But the Springfielder did attend the Olympics that year.
And as sure as she saw helicopters hovering over the Olympic Village after Israeli athletes were killed in Munich in 1972, she’ll be in London this month, having attended all the summer games in between but one: The 1980 Moscow Games the United States boycotted because of the Soviet Union’s military presence in a country called Afghanistan.
“We go in the summer because it’s warm,” joked Claire Longman of Germantown, Zimmerman’s traveling companion to the summer games since the Seoul games of 1988. “We don’t go places it’s cold.”
Before Seoul, Zimmerman traveled with Betty Dillahunt, a legendary local athlete and Zimmerman’s colleague for decades in the Health and Physical Education Department at Wittenberg University.
Longman herself has a Dillahunt connection, having graduated from Wittenberg in 1957, before starting her career as a physical education teacher at Fairmont High School, then as an elementary physical education teacher in Valley View Schools.
At 75 and 76, respectively, Zimmerman and Longman both looked lean heading into their most recent games — Longman equipped with the staying power that comes from a pair of new hips.
Exposure to games have made both very hip fans of international sports — events that have expanded their tastes far beyond the traditional American meat-and-potatoes sports of baseball, basketball and football.
“We like sports generally,” Zimmerman said. “We like team handball and volleyball. We’ve seen table tennis, weight lifting, boxing.”
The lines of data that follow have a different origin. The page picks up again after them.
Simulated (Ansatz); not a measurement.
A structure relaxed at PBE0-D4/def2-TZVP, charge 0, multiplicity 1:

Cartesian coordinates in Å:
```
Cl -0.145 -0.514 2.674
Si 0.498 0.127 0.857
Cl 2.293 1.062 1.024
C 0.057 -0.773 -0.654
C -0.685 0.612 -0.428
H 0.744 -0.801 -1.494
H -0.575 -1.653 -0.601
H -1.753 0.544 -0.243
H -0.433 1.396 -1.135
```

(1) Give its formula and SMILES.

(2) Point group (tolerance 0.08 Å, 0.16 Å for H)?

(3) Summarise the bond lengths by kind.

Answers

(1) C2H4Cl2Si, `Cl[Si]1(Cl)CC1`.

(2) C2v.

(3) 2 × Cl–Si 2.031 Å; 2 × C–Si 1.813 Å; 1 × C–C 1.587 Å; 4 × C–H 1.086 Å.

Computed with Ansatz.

Longman also has become a huge badminton fan.
“That shuttlecock goes so fast, you can’t see it,” she said.
“We just appreciate elite athletes,” Zimmerman explained. “And there’s not a bad seat in the house at any of the arenas.”
The two watch from their seats with eyes experienced enough to suspect that when they see a water polo player suddenly disappears beneath the water, holding might soon be called.
There have been highlights for them, of course, including being on hand for two of the biggest highlights of the games in Seoul. The first was when American diver Greg Louganis smacked his head on a diving board in a preliminary round, opening a nasty gash.
“He looked like a frog going in — legs all bent, arms all bent,” Zimmerman said.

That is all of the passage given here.